We might think that the idea of ‘plus size’ fashion is relatively new. The rise of the plus size blogger and curvy conventions popping up all over the place would definitely suggest that, but it’s actually been around for a lot longer than you thought. After all, people have always been different shapes and sizes and this meant that some just didn’t fit into the ‘norm.’
In a previous blog post we looked at how the standardisation of clothing sizes came about but what about ‘plus size’ fashion?

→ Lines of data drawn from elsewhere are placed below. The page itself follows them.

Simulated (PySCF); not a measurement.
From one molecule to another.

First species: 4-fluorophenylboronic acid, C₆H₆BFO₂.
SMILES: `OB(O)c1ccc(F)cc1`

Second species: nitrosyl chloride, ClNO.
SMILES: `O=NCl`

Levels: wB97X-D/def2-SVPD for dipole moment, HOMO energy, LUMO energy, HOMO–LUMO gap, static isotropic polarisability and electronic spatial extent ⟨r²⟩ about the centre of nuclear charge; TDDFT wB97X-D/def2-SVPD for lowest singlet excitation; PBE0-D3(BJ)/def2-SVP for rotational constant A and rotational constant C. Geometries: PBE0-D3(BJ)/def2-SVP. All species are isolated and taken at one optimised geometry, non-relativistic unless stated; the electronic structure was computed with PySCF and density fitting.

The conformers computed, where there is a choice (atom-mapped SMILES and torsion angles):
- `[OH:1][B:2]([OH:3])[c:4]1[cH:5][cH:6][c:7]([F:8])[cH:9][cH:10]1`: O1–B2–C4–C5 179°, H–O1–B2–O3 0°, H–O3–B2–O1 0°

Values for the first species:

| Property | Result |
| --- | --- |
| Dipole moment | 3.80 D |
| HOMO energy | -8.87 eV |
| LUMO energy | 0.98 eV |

The main difference in ‘plus size’ clothing of the past vs. now is the attitude towards it. At one time it was all about ‘slenderising’ and making larger bodies appear smaller (the market for ‘shapewear’ was huge) but not anymore. Today, body confidence is king as we reject the ideas of what society thinks is beautiful and embrace our curves.
In America, the history of ‘plus size’ fashion goes all the way back to 1904. Lane Bryant started out making maternity clothing but by the 1920s she had turned her attention to create clothing for the “For the Stout Women”
As a stickler for data, Lane Bryant measured 4,500 of her own customers. From this, she created 3 different lines with sizes between 38 and 58-inch bust.
- Tall and Stout
- Average Stout
- Short and Stout
The sales of the ‘stout’ collection quickly overtook the maternity line and Lane Bryant is still a familiar name in the ‘plus size’ fashion market today.
Across the Atlantic, “Evans Outsize” was founded in the 1930s, by the manufacturer Jack Green. The “Outsize” has since been dropped. It was the first high street retailer in the UK that made clothes purposefully for the ‘plus size’ woman.
In 1972 it introduced a mail order service and a decade later, Evans was the market leader for women’s wear above a UK size 14.
After 40 years as a private company, it was bought by the Arcadia (previously Burton) group. In 1997 it became the first company in the group to become an e-tailer. Today Evans can be found in over 100 countries worldwide.
‘Plus Size’ Fashion Today
Where would be without Jack Green and Lane Bryant*? A lot less stylish, that’s for sure.
If it hadn’t been for these two paving the way for ‘plus size’ fashion for generations to come we might still be wearing crinolines and corsets.
Thanks to these pioneers the ‘plus size’ fashion market has flourished all over the world. There are a growing number of retailers who sell clothes just for larger sizes like Simply Be, Yours Clothing, Ann Harvey etc. But we can also find ‘plus size’ranges at mainstream retailers like River Island, New Look and ASOS.
What do you think is next for the ‘plus size’ market? Let us know in the comments.
*Fun fact, Lane Bryant was actually called Lena. A spelling mistake from the bank meant that her name was spelt Lane and the change stuck.